As you can see, we have a text element with several segments of R code included. Each segment is delimited by the opeing and closing tags !%% and %%!.
xplain executes these R code segments and replaces the !%%...%%! portions of the text with the results from the code execution.

This way, you can even include more complex R structures like in the following example that works with an if construct:

<text level="1">!%% if(summary(@)$r.squared<=0.15) "Your R^2 is quite low." %%!</text>

Here, the message is only shown if the \(R^2\) of the regression does not exceed 0.15.

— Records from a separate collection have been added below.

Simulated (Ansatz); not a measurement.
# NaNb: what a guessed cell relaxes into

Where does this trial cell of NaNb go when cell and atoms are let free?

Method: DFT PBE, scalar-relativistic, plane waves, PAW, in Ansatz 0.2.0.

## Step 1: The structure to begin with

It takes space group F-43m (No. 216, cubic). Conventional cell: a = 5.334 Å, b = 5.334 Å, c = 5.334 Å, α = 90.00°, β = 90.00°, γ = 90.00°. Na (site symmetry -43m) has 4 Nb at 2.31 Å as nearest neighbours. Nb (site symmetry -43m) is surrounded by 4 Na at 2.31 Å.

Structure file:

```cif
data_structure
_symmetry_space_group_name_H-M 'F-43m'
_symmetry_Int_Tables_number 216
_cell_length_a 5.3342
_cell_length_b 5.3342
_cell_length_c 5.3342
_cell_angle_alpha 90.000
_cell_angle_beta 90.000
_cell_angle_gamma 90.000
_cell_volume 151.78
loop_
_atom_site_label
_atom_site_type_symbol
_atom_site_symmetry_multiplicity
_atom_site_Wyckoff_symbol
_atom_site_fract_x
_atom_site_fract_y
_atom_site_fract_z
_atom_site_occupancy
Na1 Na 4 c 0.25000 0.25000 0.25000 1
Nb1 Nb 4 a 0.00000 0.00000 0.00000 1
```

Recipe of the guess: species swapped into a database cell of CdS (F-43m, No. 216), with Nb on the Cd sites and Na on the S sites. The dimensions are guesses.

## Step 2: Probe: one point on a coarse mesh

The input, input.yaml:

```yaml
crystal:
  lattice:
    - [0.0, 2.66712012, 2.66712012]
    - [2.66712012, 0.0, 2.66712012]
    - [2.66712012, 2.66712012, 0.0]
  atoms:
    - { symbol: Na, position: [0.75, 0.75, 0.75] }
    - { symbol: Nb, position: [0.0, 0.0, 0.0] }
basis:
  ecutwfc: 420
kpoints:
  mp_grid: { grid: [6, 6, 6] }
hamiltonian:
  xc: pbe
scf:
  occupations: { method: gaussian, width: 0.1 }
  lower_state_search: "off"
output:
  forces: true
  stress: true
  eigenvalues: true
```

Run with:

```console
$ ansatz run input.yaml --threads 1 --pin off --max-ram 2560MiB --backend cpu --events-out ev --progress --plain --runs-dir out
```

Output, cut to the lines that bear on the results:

Two more things are noteworthy in this example:

  • The if condition conains a < which makes the whole line a syntactically incorrect XML expression. But don’t worry, xplain takes care of this. So, if you don’t mind that your XML won’t pass any XML validator check, you can leave it as it is. However, if a syntactically incorrect XML causes you sleepless nights then you can convert the comparison operators <, > as well as the ampersand (&) with the usual HTML codings (so you get avalid XML at the cost of a slightly reduced readability):
    • < becomes &lt;
    • > becomes &gt;
    • & becomes &amp;
  • Inside R code sections you don’t need output function like print or cat (at least as long as we are talking about plain text outputs). In the example above, the expression evaluates (if the condition is met) to "Your R^2 is quite good." and this is what xplain displays on the screen.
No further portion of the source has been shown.